In some African cultures, it is widely upheld that the dead have some strong links with the living, up to the point that the dead play critical parts in the affairs of the living.
Some works by African authors have expatiated this, such as Kofi Awoonor's" Songs of Sorrow." Okey Nwachuku's " Talon of the Python " is another work that expresses the calamity that the living is bound to experience if the dead is not respectfully treated.
In the Igbo society decades ago, the spirit of the dead, especially the wealthy and the highly honored in the society, is believed to be floating and stranded if a special traditional rite, known as "Okwukwu" is not performed.
Lives were consumed as a result of delayed okwukwu for Ezeala, the village head of Umelu. On a market day, when activities of the market were in full swing, a mighty iroko at the center of the market fell, and scores of the locals were consumed in the calamity that was tagged " the most gruesome in the history of the village and the environs.
When divinations were conducted, it was revealed that the calamity was as a result of delayed okwukwu for Ezeala. As the novel unfolds, intrigues, manoeuvres, and manipulations took their fullest expression.
Ahunma's emergence as the prospective sacrifice for Ezeala was laced with misfortune. The first shot was recorded when Nduka, one of the emissaries to Ndiubani market died under controversial circumstances.
It is highly abominable for a sacrifice destined for okwukwu to disappear shortly before the execution of the deed. But this is what exactly happened. Ahunma was nowhere to be found when the platform for the sacrifice was set, and the expectations were high. Who is responsible for the abomination? The question deserves some appreciations. How can the gods be placated for this? The oracle had to be consulted again to proffer solutions to this calamity, and it has to be immediate.
For Ibeji, Oparadike has to pay dearly for this. The suspicions were apt as Oparadike was the only person that had access to Ahunma.

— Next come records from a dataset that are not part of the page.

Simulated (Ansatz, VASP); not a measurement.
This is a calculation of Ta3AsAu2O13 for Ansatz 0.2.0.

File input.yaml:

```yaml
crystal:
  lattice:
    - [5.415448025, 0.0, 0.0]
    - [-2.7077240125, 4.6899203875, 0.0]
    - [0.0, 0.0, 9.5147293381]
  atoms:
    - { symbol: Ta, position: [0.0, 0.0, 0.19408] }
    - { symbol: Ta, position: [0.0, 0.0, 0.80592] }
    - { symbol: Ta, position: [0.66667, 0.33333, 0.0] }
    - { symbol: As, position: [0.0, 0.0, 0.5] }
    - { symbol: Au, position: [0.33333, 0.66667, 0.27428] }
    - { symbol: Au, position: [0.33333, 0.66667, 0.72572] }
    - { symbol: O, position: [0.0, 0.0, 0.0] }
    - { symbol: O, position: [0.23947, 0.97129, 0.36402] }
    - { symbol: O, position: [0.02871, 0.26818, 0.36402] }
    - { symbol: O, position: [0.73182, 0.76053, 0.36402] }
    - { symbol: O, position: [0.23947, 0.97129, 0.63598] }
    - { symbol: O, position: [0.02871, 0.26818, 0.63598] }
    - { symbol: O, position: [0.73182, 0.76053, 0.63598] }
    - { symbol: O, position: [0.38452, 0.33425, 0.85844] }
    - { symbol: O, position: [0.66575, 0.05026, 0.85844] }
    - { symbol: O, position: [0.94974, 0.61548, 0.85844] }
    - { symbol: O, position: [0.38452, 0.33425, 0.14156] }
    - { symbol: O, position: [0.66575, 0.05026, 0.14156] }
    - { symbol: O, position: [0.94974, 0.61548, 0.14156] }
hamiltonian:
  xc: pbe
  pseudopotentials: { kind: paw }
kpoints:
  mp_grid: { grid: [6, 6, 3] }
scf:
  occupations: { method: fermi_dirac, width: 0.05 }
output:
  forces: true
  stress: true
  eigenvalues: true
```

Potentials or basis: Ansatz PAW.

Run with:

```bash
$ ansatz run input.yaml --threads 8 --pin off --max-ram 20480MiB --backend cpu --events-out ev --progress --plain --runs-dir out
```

Unfortunately, Ibeji's plot backfired, not only that he was consumed in the ensuing murders, but his wife, Ahuzi, was also consumed. Neither were the two rascals spared. It is dangerous to dare the fiery Oparadike as the fear of him is the beginning of wisdom in Umelu and environs.
The story could not be better told by anyone else than Okey Nwachuku. Despite his stay in the United States, his rich knowledge of telling stories, beautiful ones indeed, could not be eroded.